Anti-Resilience: A Roadmap for Transformational Justice within the Energy System
Harvard Civil Rights- Civil Liberties Law Review (CR-CL), Vol. 54, pp. 1-48 (2019)
Northeastern University School of Law Research Paper No. 346-2019
49 Pages Posted: 29 Mar 2019
Date Written: 2019
Abstract
Climate change mitigation and adaptation require a transition of the energy system from one that relies on fossil fuels and is vulnerable to major climate events to one that is dependent on renewable energy resources and able to withstand climate extremes. Resilience has emerged as a conceptual frame to drive both climate and energy policy in this transitional moment. For example, in the wake of major storms such as Hurricanes Harvey and Maria, policymakers have frequently called for greater resilience of the energy system and resilience of vulnerable communities impacted by the storms.
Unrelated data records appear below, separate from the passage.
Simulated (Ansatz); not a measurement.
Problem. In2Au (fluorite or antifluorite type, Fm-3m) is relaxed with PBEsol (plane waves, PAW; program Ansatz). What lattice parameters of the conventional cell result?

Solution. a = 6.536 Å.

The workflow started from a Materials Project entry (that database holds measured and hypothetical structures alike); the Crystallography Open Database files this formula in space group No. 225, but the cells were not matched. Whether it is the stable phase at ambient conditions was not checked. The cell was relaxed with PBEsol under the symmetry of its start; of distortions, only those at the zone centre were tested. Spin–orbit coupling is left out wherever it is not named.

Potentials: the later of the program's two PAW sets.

This Article focuses on resilience at the system level. It argues that, in many cases, resilience of the energy system may actually reify structural inequality and exacerbate vulnerability. A hardening of existing energy infrastructure may also operate to harden existing social, economic, and environmental injustices that disproportionately burden the poor and people of color. Such situations call for new framings beyond resilience and transition toward liberation and transformation. This Article argues that, to facilitate the liberation of low-income communities and communities of color from the disproportionate impacts they face under the current energy system—and to foster a just transformation of the energy system—activists, policy-makers, and scholars engaged in the work of climate and energy justice must adopt a framework of anti-resilience: An antiracist and anti-oppression policy approach focused on the greater social and economic inclusion of people of color and low-income communities in the renewable energy transition.